I realize the DC Circuit court decision would stand, but what would happen to the appeal? I know not all of the people on the anti-gun side agree with the decision to appeal. If the case would become moot, if I were Heller I'd spend some time in hiding.
 
CleverNickname,

That crossed my mind as well. Sort of how Miller disappeared, isn't it?
 
It'll be the lawyers doing most or all of the arguing anyways if it's heard by the SCOTUS, as long as the lawyers go ahead we might be okay in that event...but I'm not quite sure, would the SCOTUS still let the case be argued even if the actual plaintiff has died? I would hope so, given how important this issue is.
 
D.C. to Appeal Gun Ban Decision to High Court

Associated Press
Tuesday, September 4, 2007; 12:00 AM

D.C. officials will announce details about their plans to appeal the overturning of the city's longtime handgun ban at a news conference this morning.

A federal appeals court overturned the 30-year-old ban on private handgun ownership in March, saying the broad law was unconstitutional.

Fenty has said that he plans to appeal to the Supreme Court.

Fenty, Attorney General Linda Singer, and Police Chief Cathy Lanier will announce their plans at a 10:15 a.m. news conference at police headquarters.

If the country's highest court chooses to take the case, that could end the court's long silence on the scope of individual gun rights under the Second Amendment, a prospect welcomed by both sides of the gun debate.
 
SCOTUSblog.com article
DC has asked the court a single question:
Whether the Second Amendment forbids the District of Columbia from banning private possession of handguns while allowing possession of rifles and shotguns.
The juicy part:
In challenging the D.C. Circuit ruling nullifying that law, the petition contends that it "drastically departs from the mainstream of American jurisprudence," creating a conflict with decisions of eight other federal Circuit Courts, as well as the highest local court in the city -- the D.C. Court of Appeals. "Only this Court can resolve these conflicts about the central meaning of the Second Amendment," it says.

It contends the Circuit Court majority made three errors: first, "its characterization of the nature of the Second Amendment right (which is linked to state militias)"; second, "its understanding of the scope of the right (which protects against federal interference with state militias and state gun laws)"; and, third, "its conclusion that the right, however it might be construed, is infringed by the District's law (which is targeted at the special dangers created by handguns and allows the possession of rifles and shotguns)." It argues that "each error independently requires reversal."

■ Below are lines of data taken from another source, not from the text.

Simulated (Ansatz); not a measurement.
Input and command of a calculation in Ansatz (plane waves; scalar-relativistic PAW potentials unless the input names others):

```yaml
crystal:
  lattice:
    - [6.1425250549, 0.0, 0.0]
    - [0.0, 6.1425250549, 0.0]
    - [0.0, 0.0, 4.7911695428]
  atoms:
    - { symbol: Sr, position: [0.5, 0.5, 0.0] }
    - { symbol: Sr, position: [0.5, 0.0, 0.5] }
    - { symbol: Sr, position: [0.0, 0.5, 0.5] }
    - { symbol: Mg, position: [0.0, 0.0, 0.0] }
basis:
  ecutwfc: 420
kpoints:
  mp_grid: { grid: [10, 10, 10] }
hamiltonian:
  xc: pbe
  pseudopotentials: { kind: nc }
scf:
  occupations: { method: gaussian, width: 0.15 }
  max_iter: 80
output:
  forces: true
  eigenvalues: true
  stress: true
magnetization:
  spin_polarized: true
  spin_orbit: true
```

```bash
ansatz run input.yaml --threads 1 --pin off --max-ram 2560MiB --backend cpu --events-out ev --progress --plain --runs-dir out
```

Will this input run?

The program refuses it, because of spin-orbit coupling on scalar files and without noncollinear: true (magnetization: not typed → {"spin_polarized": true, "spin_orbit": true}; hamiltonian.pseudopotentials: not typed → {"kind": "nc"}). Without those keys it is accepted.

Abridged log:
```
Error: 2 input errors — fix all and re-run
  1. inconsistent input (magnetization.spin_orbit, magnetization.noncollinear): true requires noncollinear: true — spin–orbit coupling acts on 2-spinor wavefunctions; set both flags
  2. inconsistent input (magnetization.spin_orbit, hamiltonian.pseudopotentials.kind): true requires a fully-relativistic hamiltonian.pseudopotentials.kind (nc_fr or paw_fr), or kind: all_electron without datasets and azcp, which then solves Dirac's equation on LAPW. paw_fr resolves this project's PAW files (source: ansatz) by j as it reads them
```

The petition makes no attempt to challenge the Circuit Court finding that one local resident, Dick Anthony Heller, had "standing" to bring the challenge to the city's handgun ban. Heller contended that he lives in a "high-crime" neighborhood and that the ban bars him from "possessing a functional handgun...for self-defense within his home." He had applied to register a handgun, but that was denied.
DC's actual petition
Interesting lunchtime reading.

Kharn
 
Well, it happened as expected. Now for the wait...

Third, handguns cause accidents
(From the appeal) I was unaware of this.

Handguns pose particular dangers to police officers performing
their duties,
I was also unaware of this. I always thought criminals posed dangers to officers.

Fifth, handguns enable suicide.
Debatable. A look at Japan will show that there's certainly no definitive correlation between suicide and handgun ownership.